DALRYMPLE, GOEHRING PRESS FOR FARM ASSISTANCE IN DEVILS LAKE BASIN
BISMARCK – Gov. Jack Dalrymple and Agriculture Commissioner Doug Goehring have asked federal officials to make an exception in prevented planting policy for producers in the Devils Lake basin whose farms have shrunk or disappeared due to the lake’s rising waters.
“It is undeniable that the Devils Lake waters, temporarily sitting on the farmer’s land, are preventing the planting of crops,” said Dalrymple and Goehring in a letter to William Murphy, administrator of USDA’s Risk Management agency. “However, they are currently not eligible for prevented planting payments because of current regulations that do not allow a claim on any farm land inundated for more than two years in a row or on farm land for which the initial cause of loss occurred in a prior year.”

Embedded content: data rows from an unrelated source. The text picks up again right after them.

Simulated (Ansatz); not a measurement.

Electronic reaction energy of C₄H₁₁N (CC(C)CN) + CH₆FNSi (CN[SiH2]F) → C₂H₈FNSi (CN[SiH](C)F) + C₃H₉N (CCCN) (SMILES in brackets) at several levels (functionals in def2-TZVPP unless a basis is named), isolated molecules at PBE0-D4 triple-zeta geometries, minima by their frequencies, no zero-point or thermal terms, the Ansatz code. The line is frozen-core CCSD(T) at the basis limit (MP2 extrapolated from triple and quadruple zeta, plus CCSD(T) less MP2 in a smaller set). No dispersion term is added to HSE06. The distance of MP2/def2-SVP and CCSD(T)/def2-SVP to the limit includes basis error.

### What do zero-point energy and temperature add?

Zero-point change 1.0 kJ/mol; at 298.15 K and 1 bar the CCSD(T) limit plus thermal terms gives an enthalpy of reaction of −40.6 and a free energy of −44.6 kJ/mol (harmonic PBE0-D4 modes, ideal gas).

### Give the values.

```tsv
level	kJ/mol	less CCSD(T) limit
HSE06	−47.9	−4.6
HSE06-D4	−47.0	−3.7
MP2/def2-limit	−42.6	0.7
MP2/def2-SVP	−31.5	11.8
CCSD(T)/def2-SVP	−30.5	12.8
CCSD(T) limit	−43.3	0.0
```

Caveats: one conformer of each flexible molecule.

Dalrymple and Goehring pressed RMA to issue a manager’s bulletin modifying prevented planting policies for producers in closed lake basins, such as Devils Lake, by providing prevented planting eligibility to all farmland that was tillable at the 1999 lake elevation of 1,446 feet. They said the state is investing hundreds of millions of dollars to bring this farmland back into production.
Dalrymple and Goehring said the only assistance program now available to farmers in the region, the Wetland Reserve Program (WRP), is not sufficient for compensating farmers for loss of land.
“The WRP requires that the water be less than 6.5 feet deep and carries a 30-year easement, leaving land out of production for a lifetime,” they said. “The WRP program is not the solution for many farmers in the Devils Lake region because they intend and expect to bring their land back into production.”
Dalrymple and Goehring said help is needed not only for the affected producers but for the economy of the entire region.
“The rising waters of Devils Lake have devastated the farmers in that region. Their ability to generate income from their farmland has been greatly diminished, consequently causing an overall decline in the region’s economy,” they told Murphy. “Some farmers have lost 95 percent of their farm and have virtually no farm income, while still obligated to pay real estate taxes and make mortgage payments on that inundated land. Many of these farms will not survive until the water recedes.”